NASHVILLE, Tenn. (WKRN) — On the afternoon of September 5, 1992, as kids across the country finished up the school day and turned on the television, they were greeted by the opening bars of Danny Elfman’s theme for a brand-new cartoon—Batman: The Animated Series. For fans, the show would go on to become a beloved and iconic symbol of the Caped Crusader’s lore.

That same year, construction began on a building that would go on to become an iconic symbol of Music City. The structure was completed in September 1994. While its official name these days is the AT&T Building, most know it by a different one—the Batman Building.

According to the portfolio on the project from Earl Swensson Associates, the “client wanted to make a statement in Nashville with its headquarters building to demonstrate high-tech communications.”

Standing at over 600 feet tall—with a set of twin spires shooting up into the air—the structure was an immediate presence over Nashville.

It also didn’t take long for the building to earn its “Batman Building” nickname. Nashville historian, David S. Ewing, told News 2’s Erin McCullough, the comparisons to the DC Comics hero started early.

“If you look at [news] coverage at the time when the Batman building opened in 1994, everybody saw this iconic image of Batman. Even months before the building opened, on the front page of The Tennessean, there was an image of the building and an image of Batman side by side that said, ‘Holy High Rise!’” Ewing said.

The building was unlike anything in Nashville at the time. Ironically, the structure would have looked right at home in the Gotham skyline on Batman: The Animated Series as its unique design bears an unintentional, but striking similarity to the show’s “Dark Deco” art style.

For Batman fans, BTAS’s legacy extended well beyond the show’s initial run which culminated in 1995. Much like the show’s impact on superhero fandom, the Batman building’s impact on the Nashville skyline is hard to ignore.

“It’s a landmark,” said AT&T Tennessee President Joelle Phillips. “You’re driving into town when you can first see that, you know—we’re home or always notice when I’m on a plane coming into Nashville, people looking at the window to find the Bat building.”

Phillips said the design and placement have helped make the building become an icon in Music City. “Think about every time you see a television broadcast, the [Nashville Predators], or the [Tennessee Titans] or something about Nashville—you sort of can’t show a picture of Nashville—without seeing the Bat building.”

An iconic visual that’s hard to forget. “I just thought it was the coolest thing,” said Rob Harris.
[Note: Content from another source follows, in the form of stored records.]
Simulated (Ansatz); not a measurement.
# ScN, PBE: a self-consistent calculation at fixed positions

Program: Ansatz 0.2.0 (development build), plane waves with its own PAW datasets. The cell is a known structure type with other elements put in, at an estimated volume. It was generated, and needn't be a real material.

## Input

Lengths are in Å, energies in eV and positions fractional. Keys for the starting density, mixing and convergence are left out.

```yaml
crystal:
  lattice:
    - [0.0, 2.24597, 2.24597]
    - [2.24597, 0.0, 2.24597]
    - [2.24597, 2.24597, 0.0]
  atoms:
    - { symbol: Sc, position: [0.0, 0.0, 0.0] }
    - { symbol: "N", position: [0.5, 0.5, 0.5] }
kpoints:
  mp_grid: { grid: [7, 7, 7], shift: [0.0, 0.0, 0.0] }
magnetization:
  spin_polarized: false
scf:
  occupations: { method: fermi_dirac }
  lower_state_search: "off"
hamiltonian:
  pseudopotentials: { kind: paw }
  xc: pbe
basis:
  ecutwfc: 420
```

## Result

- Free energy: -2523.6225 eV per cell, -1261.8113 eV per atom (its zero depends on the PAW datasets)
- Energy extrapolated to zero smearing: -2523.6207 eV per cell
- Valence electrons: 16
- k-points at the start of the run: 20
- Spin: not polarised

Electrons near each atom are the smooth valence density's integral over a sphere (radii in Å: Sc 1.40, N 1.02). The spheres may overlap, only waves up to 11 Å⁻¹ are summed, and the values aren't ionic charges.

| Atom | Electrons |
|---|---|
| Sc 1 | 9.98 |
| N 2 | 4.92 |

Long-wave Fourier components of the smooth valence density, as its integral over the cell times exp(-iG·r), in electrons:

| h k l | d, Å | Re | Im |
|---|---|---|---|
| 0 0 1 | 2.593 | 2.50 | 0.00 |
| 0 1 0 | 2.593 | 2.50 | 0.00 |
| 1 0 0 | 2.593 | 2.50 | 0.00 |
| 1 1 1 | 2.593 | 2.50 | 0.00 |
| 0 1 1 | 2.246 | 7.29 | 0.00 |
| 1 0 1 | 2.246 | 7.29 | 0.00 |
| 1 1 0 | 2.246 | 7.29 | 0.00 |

Harris and his family moved to Tennessee in 2000. “When we were thinking about moving to Nashville, we were driving into town from Kentucky…And when we saw the skyline, and I saw the Batman building, I even commented to my wife. I said, wow, that building looks like Batman.”

Nashville Batman
Nashville’s Batman (Courtesy: Rob Harris)

The musician—and Nashville’s own Batman—continued, “I thought it might be a sign. Maybe this is where we’re supposed to be. And now we’ve lived here 22 years and it’s by far my favorite part of the Nashville skyline.”

For Nashville, it’s more than just a construction of glass and red granite. “It’s just such a combination of things that I associate with Nashville. It’s got its own style. It’s big, and it’s kind of bold, but it’s also right there connected to things that make us Music City,” said Joelle Phillips.

For Harris, a lifelong Batman fan, the building has reaffirmed his love for the character. “I don’t know of another city that has a building like that. And for me, personally, it merged my Batman fandom with this city I’ve grown to love so much, and now they’re kind of intertwined with each other,” he said.

The AT&T Building may have never dawned a cape or cowl—it is a building after all—but that hasn’t stopped the structure from becoming an icon Music City needs.

“Some people say Batman Building, some people say the Bat Tower, some people say Bat Building, we all know what we’re talking about,” said Phillips. “It’s that special.”